1.4. Git

What is Git?

Git is a distributed version control system that is integral for managing both small and large projects effectively. It excels in tracking source code changes during software development, enabling multiple developers to collaborate on the same project without conflicts. Git is highly regarded for its robust data integrity, versatility, and support for complex, nonlinear development workflows.

Why do you need Git?

Git serves several critical purposes in software development:

Version Control: It meticulously tracks and manages changes to your project, offering the ability to revert to previous states, compare changes across timelines, and more.
Collaboration: Git facilitates simultaneous collaboration among multiple contributors on the same project. It supports branching and merging strategies, allowing seamless teamwork without risking data overwrite.
Backup and Restore: With changes stored in a repository, Git acts as a backup mechanism. You can revert your project to a prior state or retrieve lost data as needed.
Branching and Merging: Git enables you to create branches for experimenting or developing new features independently of the main project, which can later be merged back into the mainline without disrupting the ongoing development.

How can you install Git?

To install Git, consult the Git Installation Guide, which offers comprehensive instructions for a variety of operating systems. This ensures you can efficiently set up Git on any development environment.
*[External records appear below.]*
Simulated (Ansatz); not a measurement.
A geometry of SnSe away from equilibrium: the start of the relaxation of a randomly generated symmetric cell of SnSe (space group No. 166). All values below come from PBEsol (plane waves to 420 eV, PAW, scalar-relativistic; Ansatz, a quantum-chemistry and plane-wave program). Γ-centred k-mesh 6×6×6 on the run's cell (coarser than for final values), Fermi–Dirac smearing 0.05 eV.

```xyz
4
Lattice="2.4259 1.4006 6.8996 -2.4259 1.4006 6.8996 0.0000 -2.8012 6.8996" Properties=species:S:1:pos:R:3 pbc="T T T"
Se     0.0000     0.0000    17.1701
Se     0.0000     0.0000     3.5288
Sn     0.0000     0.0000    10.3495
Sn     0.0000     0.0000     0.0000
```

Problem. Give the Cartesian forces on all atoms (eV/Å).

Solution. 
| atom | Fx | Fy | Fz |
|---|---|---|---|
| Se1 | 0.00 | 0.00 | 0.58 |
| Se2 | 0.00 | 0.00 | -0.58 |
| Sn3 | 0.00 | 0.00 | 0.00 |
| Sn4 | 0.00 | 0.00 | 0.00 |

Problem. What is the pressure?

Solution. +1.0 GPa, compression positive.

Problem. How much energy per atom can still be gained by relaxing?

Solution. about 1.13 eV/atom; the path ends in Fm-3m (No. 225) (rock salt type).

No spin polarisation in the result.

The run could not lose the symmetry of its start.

# installation on mac with brew
brew install git

# install on linux with apt
sudo apt install git

How should you use Git for your project?

For Git beginners, starting with a foundational tutorial, such as the one provided by GitHub's Git Tutorial, is recommended. Here's a simplified guide to using Git in your project:

Initialize Git: In your project directory, execute git init to create a new local Git repository.
Stage Files: Stage files for your next commit with git add <file>, for instance, git add README.md LICENSE.txt.
Check Status: Use git status to view staged changes, unstaged changes, and untracked files.
Commit Changes: With git commit -m "Initial Commit", commit your staged changes to the repository, including a descriptive message about the changes.

Should you commit every file in your project?

When using Git, it's important to selectively track files. Consider the following guidelines:

Exclude Secrets: Sensitive data, such as API keys and passwords, should never be committed to your repository.
Manage Large Files: For files exceeding 100MB (e.g., dataset files), use Git Large File Storage (git-lfs) instead of directly committing them to your Git repository.
Omit Cache Files: Do not track temporary or environment-specific files (e.g., .venv, mlruns, log files) that don't contribute to the project's primary function.

To exclude certain files and directories from being tracked, create a .gitignore file in your project's root directory. This file should list patterns to match filenames you wish to exclude, for example:

# https://git-scm.com/docs/gitignore

# Build
/dist/
/build/

# Cache
.cache/
.coverage*
.mypy_cache/
.ruff_cache/
.pytest_cache/

# Editor
/.idea/
/.vscode/
.ipynb_checkpoints/

# Environs
.env
/.venv/

# Project
/docs/*
/mlruns/*
/outputs/*
!**/.gitkeep

# Python
*.py[cod]
__pycache__/

Adhering to these practices ensures your repository remains streamlined, containing only pertinent project files and thus enhancing the clarity and efficiency of your development process.